If I die tonight

This has become part of my daily prayer. This is the reminder I tell myself late at night, stressed out about the worries of tomorrow.

I shouldn’t be, right? Tomorrow may never come and we never know what’s around the corner. I know that better than some of us. And still, worry and stress are my frequent companions.

A couple of days ago I was doing a personality test and there was a statement to which I had to choose a number on a scale from 1 to 10 (least applies to most applies). The statement read: ‘I can relax easily when I want to’. Jeez… how do I answer that? Is my daughter with me? Then no. Is she away? Who’s watching her? I can’t relax completely if she’s not with me (anything can happen at any given time, like any other mom would tell you). The question got me stressed out.

Starting with the school that my daughter will need to go to (next year, mind you) and the new apartment I’ll need to find for us (close to school, of course) to wondering if I’m meant to stay single for the rest of my life and the amount of work that awaits me the next day, my nights have become a real chaos.

‘What if I die tonight?’ – I ask myself.

And just like that I smile, I breathe out the longest breath, the weight disappears from my shoulders. I relax.

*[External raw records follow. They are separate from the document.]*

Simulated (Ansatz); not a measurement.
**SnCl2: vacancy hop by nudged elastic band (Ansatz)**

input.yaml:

‘If I die tonight, my last thoughts will be of my daughter, who is right here next to me. Because she is the most precious in my life. If I die tonight, I can say life is beautiful, because I am here living it’.

At first I found it scary – why do I need to think about death in order to appreciate life? But is it really so wrong? Life and death are parts of the never ending cycle, and without one you can’t appreciate the other. Knowing my life can end this very moment puts my thoughts back on track.

A book I read recently made a big impact on me.

I am not a big fan of self help books. And this is not one of those books. It’s a book that dares you to be brave and say what you think. Life’s simply too short not to speak your mind.

I wanna state for the record that the author’s use of the word ‘dope’ was too much for me. I was interested in what Luvvie had to say about being brave, but I found it a bit annoying to read ‘dope’ in almost every other page of the book. Apart from that, it hit home.

To me, being ordinary is the equivalent of boring. To me, gray is the most boring color out there. To me, average is worse than the extreme of any given range.

Luvvie encourages you to be ‘too much’. If somebody calls you too (anything), it just means that the room you are in (or the audience) is too small for all (whole) of you. You just need to find a bigger room.

‘You are too clingy’, – London boy announced after I came back form London. Imagine – I had to feel some part of him at any given moment. I had to touch him to know he was real. This is how big my need to be close to him was. That rarely happens. I had the same need to touch Beno, always, anything and everything, any part of him. To me, it’s a beautiful thing. It’s who I am, it’s not too much.

I brushed off the remark. Then I quoted some pages to London boy. The book has an entire chapter on how TO BE too much (too anything and everything).

Speak your mind, speak the truth, be bold. Sure, don’t be reckless. If doing so leaves you hungry and homeless, literally, don’t do it. But if it helps somebody, including yourself, go for it.

So why hide how I feel about a man? Why not remind myself that when I’m gone, the only one remembering that I worked so hard or stressed out so much (sometimes without a reason) will be my daughter? Even now, reading her bedtime stories, she identifies me with the character that works too much. ‘Just like mama’, – she says.

‘If I die tonight’… I breathe out… and I smile.